I'm a student of financial engineering and am very new to all of this stuff. Now, I'm trying to make an "example of a beginners exercise", but alas, I don't have any clue on how to solve or even on how to begin this one. The exercise goes like this:
Suppose you have a PPPN where the invester recieves at maturity date $80 \%$ of his investment plus a premium, defined by: \begin{equation} p \cdot N/S_0 \cdot (S_T - S_0)^{+}, \end{equation} where $(S_T - S_0)^{+} = \max(S_T - S_0,0)$ is the positive stock return over the period $[0,T]$ ($t=T$ is the time to the Maturity date), an investment $N$ and where $p$ is the participation rate. Now, set $p$ such that the product is attractive for investors and you have a certain margin.

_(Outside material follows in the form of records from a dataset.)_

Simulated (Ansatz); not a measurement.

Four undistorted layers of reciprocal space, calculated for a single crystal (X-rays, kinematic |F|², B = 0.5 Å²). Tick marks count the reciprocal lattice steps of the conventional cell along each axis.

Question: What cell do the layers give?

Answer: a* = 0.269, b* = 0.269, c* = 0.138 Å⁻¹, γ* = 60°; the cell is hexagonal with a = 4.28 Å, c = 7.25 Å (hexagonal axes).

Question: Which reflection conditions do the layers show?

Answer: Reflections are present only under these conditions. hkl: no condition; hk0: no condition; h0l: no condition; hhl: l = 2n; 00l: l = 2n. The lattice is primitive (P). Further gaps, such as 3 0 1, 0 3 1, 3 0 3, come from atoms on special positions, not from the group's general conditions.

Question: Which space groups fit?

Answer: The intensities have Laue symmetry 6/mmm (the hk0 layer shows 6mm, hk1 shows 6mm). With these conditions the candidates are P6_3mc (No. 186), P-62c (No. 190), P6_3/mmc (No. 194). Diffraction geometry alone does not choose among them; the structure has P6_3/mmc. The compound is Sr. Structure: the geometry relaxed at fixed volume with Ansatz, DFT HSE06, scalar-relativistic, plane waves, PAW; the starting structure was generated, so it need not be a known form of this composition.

In order for this exercise to get more real, I've chosen a stock at random, say Facebook, and assumed a maturity date of 13/12/2016. Here is the information of the stock found today, credits to yahoo finance:
I thought it would be wise to choose $N= S_0= 102.12$, so that the equation of the premium simplifies to:
\begin{equation} p \cdot (S_T-102.12)^{+}. \end{equation}
Unfortunately, that's where my insights end. I don't have any clue on how to make further progress on this problem. Personally, I would just set $p =100 \%$, so you get the maximum possible return, but that can't be right. Any ideas/pointers/solutions?